Katherine's insatiable curiosity about the world and all the people in it motivated her to begin what would become her "flying life." After working in the Virgin Islands during college, she set out on her first major international trip: a one-year trip to Europe with a Eurail pass, a youth hostel card and her first suitcase with wheels. While in Europe she worked at Eastman Kodak in Stuttgart, Germany and then at the advertising agency McCann Erickson in San Francisco when she returned. Katherine then joined Pan American World Airways as a stewardess in 1966. Her decision to take up that work was not to fly with just any airline, but instead to be part of the golden age of air travel that Pan Am represented. The iconic blue globe logo spoke to her keen interest in graphic design and the elegance of upper deck first class travel – like a formal dinner party – appealed to her fascination with people and her love of language and communication. At the same time she never forgot the stark contrast of flying young soldiers to Vietnam on those same airplanes. At first her family was shocked by her decision to become a stewardess but they eventually enjoyed how the people she met and the places she visited became part of their lives, too. Although she knew that she should have left the airline industry many years before, Katherine's time with Pan Am was a pivotal period her life and how she made several of her closest friends.

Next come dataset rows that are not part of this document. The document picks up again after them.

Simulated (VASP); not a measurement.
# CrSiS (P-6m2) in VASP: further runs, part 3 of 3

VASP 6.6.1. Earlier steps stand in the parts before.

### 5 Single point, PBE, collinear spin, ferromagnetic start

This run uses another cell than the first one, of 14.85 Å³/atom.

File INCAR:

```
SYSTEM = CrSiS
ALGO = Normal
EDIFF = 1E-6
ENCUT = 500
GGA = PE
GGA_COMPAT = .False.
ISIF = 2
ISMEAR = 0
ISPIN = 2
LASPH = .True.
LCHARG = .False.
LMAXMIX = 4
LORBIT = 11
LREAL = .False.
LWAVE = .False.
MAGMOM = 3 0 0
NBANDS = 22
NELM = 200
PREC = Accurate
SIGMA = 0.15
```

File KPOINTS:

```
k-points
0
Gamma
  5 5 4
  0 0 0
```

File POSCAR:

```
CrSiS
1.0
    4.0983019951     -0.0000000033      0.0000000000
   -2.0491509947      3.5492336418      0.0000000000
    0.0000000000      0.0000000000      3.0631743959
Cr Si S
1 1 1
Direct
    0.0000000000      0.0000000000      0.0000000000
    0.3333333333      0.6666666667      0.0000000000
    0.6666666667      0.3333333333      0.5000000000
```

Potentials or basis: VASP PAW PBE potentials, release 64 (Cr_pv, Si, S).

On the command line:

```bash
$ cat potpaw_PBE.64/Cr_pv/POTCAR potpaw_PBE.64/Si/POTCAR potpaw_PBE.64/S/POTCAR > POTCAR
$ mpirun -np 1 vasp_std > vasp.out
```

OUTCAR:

Katherine loved to explore cities and was always proud of her excellent sense of direction wherever she was in the world. Regardless of her destination, she always had a swimsuit, books and a transistor radio in her suitcase. She had a particular love for Tahiti and for the exotic atmosphere and terrain of Latin America, its flora, fauna, folks and even its fragrance – apart from the diesel. But after being out in the world, she was always happy to return to her local life in San Francisco. In 1979, while living on Telegraph Hill, Katherine first met her husband John Lund Kriken, renowned urban planner and senior partner at the architecture firm Skidmore, Owings & Merrill. Their conversation began about Tahiti, Pago Pago, Guatemala, Iran, India, and the thousands of other destinations on all continents they had both visited in the course of their careers. They married on August 8, 1988 in Olema, which she described as the best day of her life.
Katherine loved San Francisco's historic neighborhoods, steep streets and hill climbs which she scaled with boundless energy until the last months of her life. She was an active member of a variety of local civic groups and a contributor to a number of social, cultural and environmental causes. She fondly recalled her volunteer work for the San Francisco Symphony, the Telegraph Hill Dwellers Association, the Sunday Afternoon Watercolor Society, Food Runners, San Francisco Planning and Urban Research, the San Francisco Airport Commission Museum Library and the Louis A. Turpen Aviation Museum. In particular, she supported Save the Bay, a non-profit organization that fights for the conservation of the San Francisco Bay and the restoration of its natural habitats (1330 Broadway, Suite 1880, Oakland, CA 94612), as well as the Californians Against Waste Foundation (922 11th Street, Sacramento, CA 95814), two central organizations in California's environmental movement in recent years. She and her husband also established the John Lund & Katherine Koelsch Kriken Urban Design Graduate Student Award, a family endowment to the University of California, Berkeley (230 Wurster Hall, Berkeley, CA 94720), to support exceptional graduate students in urban design. Donations to these causes in memory of Katherine are sincerely appreciated.
Friends and family agree that she made everything around her more beautiful – but not without challenging us all to become better people at the same time. She made sure we all moved forward and reflected on the world around us, encouraging a strong sense of independence, an awareness for global community and an openness for all the experiences a fully lived life can offer. At the same time she was very conscious of the importance of family, which she understood to include the many close friendships she so treasured throughout her life. To sit at her table was always an encounter with culture, not just through her love of cooking but much more so for her remarkable ability to bring together fascinating people of all generations for stimulating conversation and new ideas.
Katherine is survived by her husband, John Lund Kriken, her brother and sister-in-law John Oliver Koelsch and Leslie Haas Koelsch of San Francisco, her sister Dorothy Jane Koelsch Houghton and her husband Dean Palmer of Coeur d'Alene, Idaho, her brother-in-law and sister-in-law Rolf Nord Kriken and Rita Abbey Kriken, her nephew Ryan Nord Abbey Kriken, all of Kelseyville, California, her nephew Luke Lund Abbey Kriken of Umbuto, New Mexico, her brother-in-law Dennis Patrick Houghton of Benton City, Washington, her nephew Peter Gabriel Houghton of Los Angeles, his wife Sara Pelone Houghton and daughters Audrey Neil and Piper Jane, and her niece Katherine Jane Houghton of Kiel, Germany, her husband Jens-Michael Jensen and their son Henning Oliver.
Her ashes will be scattered in Idaho.